Summary of Complainant’s evidence:
The complainant had been experiencing inter-personal difficulties with her manager and sought a meeting on the 5th of February 2016 with the owner of the business to raise a grievance about how she was being treated by her manager.
This took place on February 8th, 2016 at 8.30am and was attended by the owner, and another person who the complainant believes to be a Director and who is the owner’s husband and a solicitor.
The complainant had asked for this meeting because on several occasions she felt bullied and alienated from the other employees and wanted to resolve this issue amicably.
She was surprised that the other director was in attendance as she had asked to meet the owner alone.
More significantly she had not been told prior to the meeting that she would be meeting with two directors and so felt intimidated.
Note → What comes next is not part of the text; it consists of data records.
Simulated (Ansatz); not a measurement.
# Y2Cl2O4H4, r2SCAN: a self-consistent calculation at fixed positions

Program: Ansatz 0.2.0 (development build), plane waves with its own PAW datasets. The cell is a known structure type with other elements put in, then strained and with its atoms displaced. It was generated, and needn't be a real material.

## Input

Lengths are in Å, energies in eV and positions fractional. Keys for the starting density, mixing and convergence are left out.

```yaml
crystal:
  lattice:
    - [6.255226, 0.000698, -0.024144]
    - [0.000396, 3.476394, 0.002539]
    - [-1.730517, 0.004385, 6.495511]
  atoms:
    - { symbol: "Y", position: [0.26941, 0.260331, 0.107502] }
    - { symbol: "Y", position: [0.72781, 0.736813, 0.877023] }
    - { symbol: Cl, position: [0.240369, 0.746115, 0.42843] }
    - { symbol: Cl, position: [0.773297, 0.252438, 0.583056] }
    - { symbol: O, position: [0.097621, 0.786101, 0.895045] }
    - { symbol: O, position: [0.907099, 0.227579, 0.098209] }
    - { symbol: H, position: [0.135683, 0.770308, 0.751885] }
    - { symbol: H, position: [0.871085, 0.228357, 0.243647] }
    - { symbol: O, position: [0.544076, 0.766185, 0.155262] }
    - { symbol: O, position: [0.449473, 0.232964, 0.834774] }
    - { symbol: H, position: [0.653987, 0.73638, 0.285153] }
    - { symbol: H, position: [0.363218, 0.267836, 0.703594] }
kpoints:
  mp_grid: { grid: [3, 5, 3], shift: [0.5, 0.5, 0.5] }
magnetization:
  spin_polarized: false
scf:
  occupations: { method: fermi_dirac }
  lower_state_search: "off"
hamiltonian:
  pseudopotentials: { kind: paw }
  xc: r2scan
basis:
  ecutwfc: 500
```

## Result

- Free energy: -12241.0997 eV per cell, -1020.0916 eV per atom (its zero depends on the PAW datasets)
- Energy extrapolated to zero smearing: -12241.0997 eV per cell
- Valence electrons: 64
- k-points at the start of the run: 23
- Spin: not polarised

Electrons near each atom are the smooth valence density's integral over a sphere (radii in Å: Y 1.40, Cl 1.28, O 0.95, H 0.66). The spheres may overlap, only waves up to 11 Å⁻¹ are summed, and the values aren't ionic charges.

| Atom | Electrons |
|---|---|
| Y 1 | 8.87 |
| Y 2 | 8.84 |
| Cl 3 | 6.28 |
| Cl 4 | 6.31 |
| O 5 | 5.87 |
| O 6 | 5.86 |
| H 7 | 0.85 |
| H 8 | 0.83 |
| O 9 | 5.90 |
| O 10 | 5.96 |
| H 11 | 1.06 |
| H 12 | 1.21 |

She was not given the option of bringing in anyone else as a witness.
During this meeting she explained her grievance but she (the complainant ) was accused of being a bully which she denied.
No attempt was made to try to resolve the issue and the points she made were not acknowledged.
Although the owner stated it was not a personal issue the complainant felt there was a personal dimension to it as two co-workers had deleted her from Facebook several months ago yet remained friends with her colleagues.
Along with this there were several occasions when she was treated differently from other staff members and asked to carry out tasks that others were not. She was told that after six months of employment she would be receiving a pay rise which did not materialise.
On many occasions she would go the working day without receiving any lunch breaks or would only receive ten or fifteen minutes. The owner’s explanation for this was that she paid for lunch breaks instead as this was in the nature of the industry.
Any excess hours worked went unpaid also .
After outlining her problems, the complainant was told by the Owner that her ‘hands were tied’ and she had no option to but to terminate the complainant’s employment. She feels that this is unfair dismissal as she had not been given any warnings or notice.
She says she was more then willing to try resolve the issues and talk them through which is evidenced by the fact that she was the one who called the meeting.
Although she employed by the respondent for a week short of one year she was never given a contract of employment (or statement of her terms of employment)
Respondent’s Submission and Presentation:
The Respondent did not attend. No explanation was offered for the non-attendance.
Conclusions and Findings
I have considered all relevant evidence that was laid before me prior to and in the course of the hearing.
I am satisfied that the respondent was properly notified of the hearing and failed to attend or provide any explanation for not attending. Solicitors acting for the respondent confirmed on March 4th that they were on record and consenting to the adjudication which took place under the Industrial Relations Act.
They also raised a preliminary issue regarding jurisdiction to the effect that the complainant did not have twelve months service and therefore ‘cannot succeed in any claim for unfair dismissal’.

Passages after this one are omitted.